“Don’t go down unless it’s your last resort to make that save.” These words were constantly drilled in to me by my hockey coaches back in the 1980s and 90s when I was learning how to be an effective goaltender. Up until the late 90s, hockey goalies were taught to come far out of the net, aggressively challenge the shooter, and stay on their feet for as long as possible. The expectation was that the player shooting the puck would hit you in the pads or miss the net. The players in today's game would burn you if you took the old “stand up and aggressively challenge the shooter” approach.
One of my closest friends approached me and asked me if I would be interested in getting some newer goalie equipment and splitting the games in a local adult ice hockey league a couple years ago. I was in for a huge surprise after taking many years away from playing the game!
For starters, the equipment was drastically different than the gear I was accustomed to using in the years before. It felt foreign to me…I could not skate or execute the same body movements that remained in my muscle memory. The manner in which this position is played in the modern game requires the goalies to play deeper in the net and drop onto their knees into a save selection known as the butterfly on more than 85 percent of the shots. Go down!? What do mean? Really? Since when? Yup…the object is to play the percentages and take the lower part of the net away from the shooters. I felt like I was under a rock for the past ten years. The modern game is considerably faster and the players shoot harder.

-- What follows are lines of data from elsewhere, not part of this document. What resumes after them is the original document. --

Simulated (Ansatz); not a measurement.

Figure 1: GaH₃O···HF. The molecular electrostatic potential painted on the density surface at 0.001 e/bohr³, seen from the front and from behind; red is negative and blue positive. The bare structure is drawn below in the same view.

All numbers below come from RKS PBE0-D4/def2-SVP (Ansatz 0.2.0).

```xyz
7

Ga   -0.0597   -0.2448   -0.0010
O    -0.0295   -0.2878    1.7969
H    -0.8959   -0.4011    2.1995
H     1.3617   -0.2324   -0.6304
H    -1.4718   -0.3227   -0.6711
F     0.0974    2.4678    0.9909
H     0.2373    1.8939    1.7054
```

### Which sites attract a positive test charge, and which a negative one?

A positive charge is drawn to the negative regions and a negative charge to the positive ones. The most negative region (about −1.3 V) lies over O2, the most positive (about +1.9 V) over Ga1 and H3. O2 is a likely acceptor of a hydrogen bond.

Eventually, you will have to adapt to the changes that occur in any discipline or aspect of life if you plan on reaching the pinnacle. Would we have the means and opportunities to connect the way we do today if we all insisted on living in the same paradigm from fifty years ago?
We are clearly capable of accepting, adapting, and evolving. Yet, so many of us continue to hold onto thoughts and processes that are obsolete. Doing something the way it used to be done in the past does not necessarily make it great again. Adapt and remain fluid.